Q: American here;  I am never sure that I understand the source, meaning, and cultural nuances of British vernacular, most recently the gist of two words, “tosser” and “twee.” Where are they on the incendiary scale?

A: “Tosser” and “twee”—sounds like a UK law firm. Well, both of these British terms are derisive, but to varying degrees.

The slang noun “tosser,” dating from the 1970s, is pretty high on the incendiary scale. It’s defined in the Oxford English Dictionary as “a term of contempt or abuse for a person; a ‘jerk.’ ” (A “jerk-off” is closer to its etymological roots.)

The colloquial adjective “twee,” dating from the early 1900s, isn’t nearly as insulting. British speakers use it the way Americans use “precious” in its negative sense of overly nice or affected.

“Tosser,” the OED says, is probably derived from the verbal phrase “toss off,” meaning to masturbate. This phrase can be transitive (as in “he tossed himself off”) or intransitive (“he tossed off”).

The OED’s earliest recorded use of this phrase is from a poem in The Pearl, a journal of Victorian erotica that was briefly published in 1879 and ’80: “I don’t like to see, though at me you might scoff, / An old woman trying to toss herself off.”

Oxford also describes an earlier noun usage, in which “toss-off” was “coarse slang” for “an act of masturbation.” This usage was recorded as far back as 1735 in The Rake’s Progress etchings of Hogarth: “And take a Toss-off in the Porch.”

Suffice it to say that the underlying sense of “tosser,” a term first used in the 1970s, is masturbator—or, to use a slightly earlier British vernacular term, “wanker.” (On the source of the mid-20th-century verb “wank,” the OED has only “origin unknown.”)

But despite its underlying sense, “tosser” is generally (though not always) used loosely to mean, as the Collins English Dictionary says, “a stupid or despicable person.” 

The OED’s earliest published example is from a 1977 issue of the British music magazine ZigZag: “She came on in a big mac and flashed her legs like an old tosser before throwing it off.”

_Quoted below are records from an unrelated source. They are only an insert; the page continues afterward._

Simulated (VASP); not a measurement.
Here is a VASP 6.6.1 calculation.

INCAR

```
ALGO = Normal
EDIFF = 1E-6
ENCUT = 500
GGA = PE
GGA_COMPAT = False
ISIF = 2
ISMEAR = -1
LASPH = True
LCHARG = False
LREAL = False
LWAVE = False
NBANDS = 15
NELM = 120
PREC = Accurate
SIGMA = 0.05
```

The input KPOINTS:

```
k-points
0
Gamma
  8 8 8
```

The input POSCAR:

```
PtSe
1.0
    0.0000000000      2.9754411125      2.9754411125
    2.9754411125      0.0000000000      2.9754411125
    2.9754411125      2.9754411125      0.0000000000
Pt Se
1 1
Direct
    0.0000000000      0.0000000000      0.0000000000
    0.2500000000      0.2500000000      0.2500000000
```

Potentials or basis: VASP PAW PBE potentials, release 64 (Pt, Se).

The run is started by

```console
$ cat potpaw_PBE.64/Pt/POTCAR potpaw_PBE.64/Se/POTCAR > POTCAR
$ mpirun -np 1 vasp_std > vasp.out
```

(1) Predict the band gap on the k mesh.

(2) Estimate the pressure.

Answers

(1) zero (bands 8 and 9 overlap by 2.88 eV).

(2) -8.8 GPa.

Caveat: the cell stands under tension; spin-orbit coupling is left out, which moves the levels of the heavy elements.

This milder example is from the British mystery writer Peter Inchbald’s novel Short Break in Venice (1983): “Poor little tosser. As if he wasn’t suffering enough already.”

As for “twee,” it represents “an infantile pronunciation of sweet,” the OED says. And originally “twee” simply meant “sweet,” as in this 1905 example from Punch: “ ‘I call him perfectly twee!’ persisted Phyllis.”

But today, Oxford says, the adjective is seen “only in depreciatory use,” and means “affectedly dainty or quaint; over-nice, over-refined, precious, mawkish.”

Standard dictionaries agree.

Merriam-Webster’s Collegiate Dictionary (11th ed.), defines “twee” as chiefly British and meaning “affectedly or excessively dainty, delicate, cute, or quaint.”

The Macmillan Dictionary puts it this way: “something that is twee is intended to be attractive but seems too perfect to be real.”

The OED gives this example from a 1983 issue of a former BBC publication, the Listener: “Mike Nichols’s thriller-fantasy about dolphins should be as nauseatingly twee as the worst Disney—but it isn’t.”